If I am going to be truthful, I’ve gotta say that I don’t feel done mothering babies yet. There’s something in my heart and brain, something organic that drives that feeling. Nature tells me that I’m a mother, even though my body disagrees.
Some folks don’t understand that drive…they don’t “get” why someone like me, who has plenty of other people in her life to love and care for, feels the need to have/parent a(nother) baby. It boggles their minds why someone like me just can’t get over it. If I adopt, I may be accused of causing trauma to lots of people, and perhaps I have. Perhaps I hope to avoid that in the future by not adopting again. If I pursue infertility treatments instead, I may be accused of having baby lust. Perhaps instead, some think that people like me should just chuck it all and just get over it. Maybe find a job in daycare. Some of those folks that might tell me this are the same ones that either lost their babies or their parents through adoption. When they’ve been told to get over their loss–that they’re not entitled to it…well, that’s a big deal, and it makes total sense to me why this would be more than upsetting to them, and why they speak out against it. Their loss is cellular. Getting over it doesn’t make sense. Nor would it be kind of me to say to them to just go work with kids, volunteer at a pet center, hug your nieces and nephews…those things might enhance their lives, but certainly doesn’t replace that core emptiness.

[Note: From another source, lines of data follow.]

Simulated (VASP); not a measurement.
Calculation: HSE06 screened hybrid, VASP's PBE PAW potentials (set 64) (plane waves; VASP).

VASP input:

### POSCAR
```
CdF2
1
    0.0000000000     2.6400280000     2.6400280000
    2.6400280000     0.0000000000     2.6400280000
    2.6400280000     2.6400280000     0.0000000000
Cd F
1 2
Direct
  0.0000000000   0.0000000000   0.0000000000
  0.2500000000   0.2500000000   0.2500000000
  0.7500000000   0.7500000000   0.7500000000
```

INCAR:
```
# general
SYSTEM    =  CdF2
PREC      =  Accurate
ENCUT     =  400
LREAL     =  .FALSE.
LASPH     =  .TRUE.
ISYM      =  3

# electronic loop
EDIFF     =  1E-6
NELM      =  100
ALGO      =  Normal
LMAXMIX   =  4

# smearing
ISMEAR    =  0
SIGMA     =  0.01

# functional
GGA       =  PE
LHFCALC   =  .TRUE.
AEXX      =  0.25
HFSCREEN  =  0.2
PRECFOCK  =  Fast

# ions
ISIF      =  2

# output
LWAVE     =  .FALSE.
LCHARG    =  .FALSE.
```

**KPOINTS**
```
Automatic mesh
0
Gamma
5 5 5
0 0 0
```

And FINALLY, on to my point…
Loss can come in varying degrees, different people have different skills for managing grief after loss. Loss is personal. Each person’s perspective is different. We all get there at different times. Some of us hang on to our grief because it is a comfort to be able to stay angry—anger is energy and energy pushes change. Some of us don’t like the way the anger has changed us, so we look to find a different way to cope. But some losses, as you know, you don’t get over. You find a way to work it into your life, move beyond it, turn it to something positive, or at least whittle it down so its not so negative. You live with it and hopefully accept it, but sometimes getting over it just doesn’t happen. Its not wrong, its not right. It just is.
What must be done among us to be able to recognize one another’s pain and loss and respect each other, if not for our resulting actions or beliefs, but for the humanity that we all share in the experience of loss?